FIVE CENTS ONCE A WEEK
The Onlooker
The Onlooker
Subscription: One Dollar a Year
Price: Five Cents
CONTENTS
THE CASUAL CLUB
Tammany and Its Missing Funds—
Mr. Nixon and his Failure—Mr.
Carroll's Troubles with Mr. Croker—
The Latter Gone for Good
POETRY
No Time Like To-Day
Artistic Disarray
AS YOU LIKE IT Fielders
Who Loves a Lord?—Killing for
Futurity—Mistake in Vocation—Foreign
Devils Again—Heaven or Hell—Adam
a Myth—Hurrah for Noah—Callow
Judgment—Champagne and Champagne
THE PLAY Jaques
LADY BETTY'S COMMENT Betty Stair
DRIFT OF THE DAY Skirving
THAT SMUGGLED SILK By the Old Lobbyist
Copyrighted by The Observer Publishing Co., 1902
The Observer Publishing Company
Mercantile Library Building
Astor Place, New York City
The Onlooker
Vol. I MAY 28, 1902 Part 2
The Casual Club
On last Thursday evening the Casual Club was gathered about a corner table in Sherry's. The great room was beautiful, the music brilliant, the setting and table appointments magnificent, and the dinner all that might be asked. There came but one thing to grieve the tempers of our members—the service was slip-shod, inattentive, vile. One wonders that so splendid an arrangement should be left unguarded in the most important particular of service; that Sherry, when he has done so much, should permit himself to be foiled of a last result by an idle carelessness of waiters, who if they do not forget one's orders outright, execute them with all imaginable sloth. They attend on guests as though the latter were pensioners, and are listless in everything save a collection of the gratuity, personal to themselves, which their avarice and a public's weakness have educated them to expect.
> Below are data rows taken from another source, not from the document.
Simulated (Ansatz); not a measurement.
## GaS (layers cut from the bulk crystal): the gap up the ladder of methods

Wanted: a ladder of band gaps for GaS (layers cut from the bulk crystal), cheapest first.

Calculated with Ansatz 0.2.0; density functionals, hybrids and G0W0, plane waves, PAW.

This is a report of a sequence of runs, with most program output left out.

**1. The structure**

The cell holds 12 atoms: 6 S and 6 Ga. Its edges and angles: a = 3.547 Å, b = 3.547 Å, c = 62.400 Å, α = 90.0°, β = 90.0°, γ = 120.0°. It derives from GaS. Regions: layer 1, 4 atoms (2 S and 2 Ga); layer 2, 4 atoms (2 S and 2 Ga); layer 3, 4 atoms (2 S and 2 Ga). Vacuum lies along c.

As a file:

Clams had occurred, and while we were discussing these small sea-monsters, Fatfloat broke suddenly forth. "I don't know if it be a subject for self-gratulation or no, but I observed that the daily papers took quick note of my statement that Tammany Hall was looted of its last shilling. For the guidance of these energetic folk of ink and types, I will unfold a further huddle of details. Instead of nine hundred thousand dollars, there were more than one million collected for the Tammany campaign. No one can show where so much as two hundred thousand dollars were honestly disbursed. Let me tell a story; it may suggest an idea to our diligent friends of the Dailies. There is a rotund, porpoise-shaped globular gentleman known of these parts as 'Bim the Button Man.' This personage went into the printing business at the beginning of the late campaign and went out of it—like blowing out a candle—at the close. Bim the Button Man, for his brief parade as a printer, took a partner. Or perhaps the partner took Mr. Bim. The partner was and is a doughty 'leader.' It was the new-made firm of 'Bim' that flourished in the production of those posters and lithographs of Mr. Shepard which for so long disfigured the town. Mr. Mitchell, printer, complained bitterly over this invasion of his rights by Mr. Bim. The latter snapped pudgy fingers at the querulous Mr. Mitchell by virtue of his powerful partner. Who was Mr. Bim's partner? One year before when Mr. Mitchell's bill was seven thousand dollars, Mr. Croker, being in a frugal mood, felt excessively pained. Why then should it mount last autumn to three hundred thousand dollars and excite neither grief nor reproach? And what was got for those three hundred thousand dollars? When a show leaves New York, it carries posters wherewith to embellish each fence and bill board in the land; and yet no show ever paid more than ten thousand dollars for paper. Five thousand dollars will cover every possible coign of bill-sticking advantage and hang, besides, a lithograph of Mr. Shepard in every window in the city of New York. Then wherefore those three hundred thousand dollars of Tammany? There be folk on the finance committee who should go into this business with a lantern. The most hopeful name of these is Mr. McDonald, our great subway contractor and partner of Mr.